Why Young Debaters Make Good Leaders

Bo Seo Wall Street Journal 

When Ketanji Brown Jackson takes her seat on the Supreme Court, she will be one of four sitting justices who were once on their high school or college debate team. Presidents Johnson, Nixon and Carter debated, as did Toni Morrison and Bruce Springsteen, Twitter cofounder Jack Dorsey and former PepsiCo CEO Indra Nooyi. Oprah Winfrey has said of her time in speech and debate: “it’s about the power of words to influence ideas, to uncover higher truth, to change minds, and for a lot of people even to change lives.”

The rules of competitive debate are simple. Two teams are randomly assigned to argue for and against a proposition—say, that people should not eat meat. Each speaker has equal time, between seven and 12 minutes, to make their arguments before an impartial adjudicator, who awards the debate to the side that has persuaded them. No special equipment is required, though some debaters have strong feelings about the pens they use to take notes.
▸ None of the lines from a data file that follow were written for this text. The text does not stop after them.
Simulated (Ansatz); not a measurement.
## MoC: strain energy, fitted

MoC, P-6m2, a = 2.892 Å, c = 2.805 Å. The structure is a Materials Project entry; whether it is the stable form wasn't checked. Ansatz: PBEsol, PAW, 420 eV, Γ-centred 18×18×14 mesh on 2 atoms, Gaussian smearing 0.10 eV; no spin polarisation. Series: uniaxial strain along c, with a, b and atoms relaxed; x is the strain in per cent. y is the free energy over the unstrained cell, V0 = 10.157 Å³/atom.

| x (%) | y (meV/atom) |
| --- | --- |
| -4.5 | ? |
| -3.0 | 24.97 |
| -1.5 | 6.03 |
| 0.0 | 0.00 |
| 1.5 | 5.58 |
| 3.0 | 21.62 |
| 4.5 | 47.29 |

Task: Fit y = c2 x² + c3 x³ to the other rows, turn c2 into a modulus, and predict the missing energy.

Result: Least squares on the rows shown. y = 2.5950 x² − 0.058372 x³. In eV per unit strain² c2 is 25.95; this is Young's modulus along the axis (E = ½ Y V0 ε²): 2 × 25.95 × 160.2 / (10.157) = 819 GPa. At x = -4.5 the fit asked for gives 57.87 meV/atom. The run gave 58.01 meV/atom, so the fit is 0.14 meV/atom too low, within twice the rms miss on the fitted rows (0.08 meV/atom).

As a shy 10-year-old, I was drawn to participate in my first debate by the promise of attention.

People come to debate for a variety of reasons. Some are possessed by the adolescent impulse to utterly defeat their adversaries. Others desire the limelight but lack athletic or artistic talent. As a shy 10-year-old who had recently immigrated to Australia from South Korea, I was drawn to participate in my first debate in 2005 by the promise of attention—a few minutes in which the room would quiet to hear my voice.

When I stood to deliver my first speech, on a dreary afternoon in my suburban elementary school, I sensed the sour will of my opponents and the expectations of the audience. Then, as I began to talk, I felt the border separating inner ideas and outer expressions dissolve. I saw movements in the crowd, too: a twitch of recognition, an irregular breath, a slight nod.

That moment, when the hard surface of the world yields to persuasive effort, imparts the dizzying and addictive realization that one has the power to change other people’s minds. Malcolm X wrote of his first round on a prison debate team: “Standing up there, the faces looking up at me…if I could sway them to my side by handling it right, then I had won the debate—once my feet got wet, I was gone on debating.”

The thrill of this moment is fleeting, however, because the next stage in a debater’s education is a series of defeats. A newly discovered voice comes with no instructions on how to use it persuasively, and the most bruising lesson of debate is that being correct is no guarantee of being persuasive. In fact, when debaters feel most convinced of their position they often suffer the worst defeats, because certainty invites carelessness and bombast.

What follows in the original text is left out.